It's been a little over a week since the Brussels Court of Appeal dismissed the UCI's appeal against the suspension of its Maximum Gear Ratio Test Protocol, on 20 May 2026, leaving the rule shelved and giving SRAM a legal victory to the delight of many cycling tech obsessives. Norton Rose Fulbright, the law firm that represented SRAM, has now published a detailed account of the ruling, explaining why the court sided with the American drivetrain manufacturer on every ground, and it offers an interesting insight on where these cases may go in future.
The court upheld the Belgian Competition Authority's (BCA) October 2025 interim suspension in full, finding that the BCA made no manifest error in concluding that the protocol was, on its face, a restriction of competition law. The suspension remains in force to prevent what the court described as serious, imminent, and irreparable harm to SRAM and the professional cycling teams using its equipment.

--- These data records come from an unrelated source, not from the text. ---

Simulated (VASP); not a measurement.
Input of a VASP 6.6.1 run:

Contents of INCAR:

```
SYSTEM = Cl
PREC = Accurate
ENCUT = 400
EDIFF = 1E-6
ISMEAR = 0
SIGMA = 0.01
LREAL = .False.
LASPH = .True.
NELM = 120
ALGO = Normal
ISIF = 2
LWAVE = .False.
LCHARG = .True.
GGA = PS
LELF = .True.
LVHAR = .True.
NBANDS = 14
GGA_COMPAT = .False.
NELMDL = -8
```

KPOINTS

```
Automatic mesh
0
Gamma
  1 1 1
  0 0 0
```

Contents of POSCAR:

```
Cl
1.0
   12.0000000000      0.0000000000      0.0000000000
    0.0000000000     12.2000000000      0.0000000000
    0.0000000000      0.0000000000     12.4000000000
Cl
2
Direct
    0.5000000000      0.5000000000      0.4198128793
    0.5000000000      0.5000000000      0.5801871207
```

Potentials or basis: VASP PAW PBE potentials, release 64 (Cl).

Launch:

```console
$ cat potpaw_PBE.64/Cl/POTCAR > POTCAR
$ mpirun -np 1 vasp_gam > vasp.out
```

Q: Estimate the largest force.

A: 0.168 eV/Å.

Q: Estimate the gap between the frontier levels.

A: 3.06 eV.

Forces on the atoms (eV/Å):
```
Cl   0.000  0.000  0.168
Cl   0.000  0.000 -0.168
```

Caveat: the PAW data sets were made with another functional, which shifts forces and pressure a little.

The dispute centres on a rule the UCI adopted in June 2025 following discussions within SafeR, its safety advisory body. The protocol capped maximum gear development at 10.46 metres per pedal revolution, the distance a bike travels for one full turn of the pedals, equivalent to a 54-tooth chainring paired with an 11-tooth cog. The UCI said the aim was to limit extreme rider speeds as a safety measure, and that the rule applied uniformly across the peloton.
SRAM's RED AXS groupsets use a 10-tooth smallest cog. Under the protocol, teams running SRAM equipment would have had to mechanically and electronically block that cog or race with a degraded 11-speed configuration, while Shimano-equipped rivals could compete with their full, unmodified drivetrains. SRAM filed a complaint with the BCA, which ordered the protocol's immediate suspension on 9 October 2025. The UCI appealed and lost.
Why the court sided with SRAM
Norton Rose Fulbright's account identifies three main elements in the ruling, each grounded in European competition law and each reaching beyond the specifics of gear ratios.
First, on process, the court applied the European Court of Justice's Superleague and ISU case law, which requires sports federations adopting rules that bind athletes, teams, and equipment manufacturers to do so within a framework based on substantive criteria and procedural safeguards ensuring transparency, objectivity, precision, and non-discrimination. Without that framework, the rules are treated as harmful to competition by their very nature, without any need to examine actual market effects.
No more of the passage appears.